As data scientists, we love participating in some initiatives outside the scope of our daily jobs. This gives us the ability to learn new things that are not directly related to our field of expertise and take a fresh look into complex analytical problems. At the same time, these kinds of experiences allow us to collaborate with colleagues who normally work in separate projects and enrich our network of contacts. Last year, we participated for the first time in the FEIII 2018 challenge. It was such a great experience, that this year we have decided to collaborate with the University of Maryland in organizing the challenge as well.
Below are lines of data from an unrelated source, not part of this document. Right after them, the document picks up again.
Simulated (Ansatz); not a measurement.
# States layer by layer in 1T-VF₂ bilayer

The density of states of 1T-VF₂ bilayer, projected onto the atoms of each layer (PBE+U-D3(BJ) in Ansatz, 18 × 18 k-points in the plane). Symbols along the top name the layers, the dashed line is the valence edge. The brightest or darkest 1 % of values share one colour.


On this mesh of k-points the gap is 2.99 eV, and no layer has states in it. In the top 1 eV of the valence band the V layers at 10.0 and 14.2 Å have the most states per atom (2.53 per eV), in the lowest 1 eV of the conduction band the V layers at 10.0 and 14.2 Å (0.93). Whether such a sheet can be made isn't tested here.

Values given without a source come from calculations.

What does FEIII stand for?
The Financial Entity Identification and Information Integration (FEIII) is a challenge hosted by the workshop “Data Science for Macro-Modeling with Financial and Economic Datasets” (DSMM). This workshop is held simultaneously with the SIGMOD Conference. SIGMOD is one of the most well-known conferences in the field of database management.
In the last years, it has increased its scope to the application of machine learning to database management problems, and to end-to-end machine learning.
DSMM workshop’s goal serves two purposes: Firstly, to extract useful insights from financial data. On the one hand, there are multiple open data sources ready to be used for this purpose. On the other hand, there are multiple key industry players and government organizations interested in these insights. There’s room to make important contributions to this field.
Secondly, the workshop wants to find the most appropriate methods for dealing with this task and try to build a benchmark of different approaches, so that later on the same methods can be extrapolated to other data. This purpose is very useful for BBVA Data & Analytics, where we deal with very different data in terms of privacy, language, and features but we face similar challenges when it comes to cleaning and integrating separate data sources or building a financial knowledge graph.
The way DSMM tries to achieve its goal is to gather a community of people both in Academia and Industry and make them collaborate. Here it’s where the FEIII challenge comes into play, organizing a long-term challenge (it lasts over a month) so that more than just preliminary approaches can be used. But organizing a challenge it’s not straightforward.
Which are the FEIII challenge organization difficulties?
One of the main difficulties when trying to put different people working for the same goal is data. Because of privacy policies, data can’t be easily shared. Therefore, FEIII challenge tries to focus on public data as the starting point.
This year we are lucky to count on Enigma to provide a terrific dataset, full of economic signals and analytic challenges. As recently described by Forbes, Enigma is a company providing free curated public data. Its ability to rapidly make sense of this data and link it to private data has attracted some of the world’s leading companies, from BlackRock to PayPal.
The Dataset: U.S. Customs and Border Protection’s ‘Automated Manifest System’ (AMS)
This year the challenge is based on a comprehensive dataset of the bills of lading header information from the U.S. Customs and Border Protection Agency’ Automated Manifest System (AMS), for incoming US shipments in 2018.
This dataset provides a wonderful look into the U.S. commercial trade, and therefore a huge part of the world trade. It provides information on goods that arrive at U.S. ports on containerized shipping from all over the world. It’s also a test for your data processing skills with more than 16 million records for the first half of 2018.
You may have a look at some of the insights that Ben Matheson has provided in this visualization.
Did you know that Alaska’s the Bering Sea is the marine highway for thousands of transits between the two largest economies, China and the USA?
The Challenge: Mapping trade
The AMS dataset is rich with both macro-economic signals and microeconomic information on exporting companies. In order to please every Data Scientist in FEIII 2019 we have designed two tasks:
- A SCORED Task will focus on finding exporters for a given product and country. Such reference datasets have significant commercial value, e.g., exporters are usually targeting customers for a financial services company.
- An OPEN task that aims to the creativity of the participants and may answer interesting questions as follows:
- Summary of trends; visualization of flows; outliers.
- Given an industry sector, characterize the most significant products, sources, and ports.
- Given a product, identify potential bottlenecks including sources and ports of entry.
- March 10 Release Datasets.
- April 15 Abstract submission to DSMM Workshop.
- May 1 Early registration deadline for SIGMOD 2019 and DSMM.
- May 15 Scoring of participant solutions.
- May 31 Camera-ready short paper submission to DSMM Workshop.
- June 30 DSMM Workshop.
Have a look at the data! Try to find your favorite food or wine in the dataset browser provided by Enigma.
You will discover how real datasets challenge real data scientists. Interested in unsupervised data cleaning, graph analytics, record linkage or collective text classification? How do they scale to millions of records?
We expect your submission by May. and welcome you to SIGMOD in Amsterdam!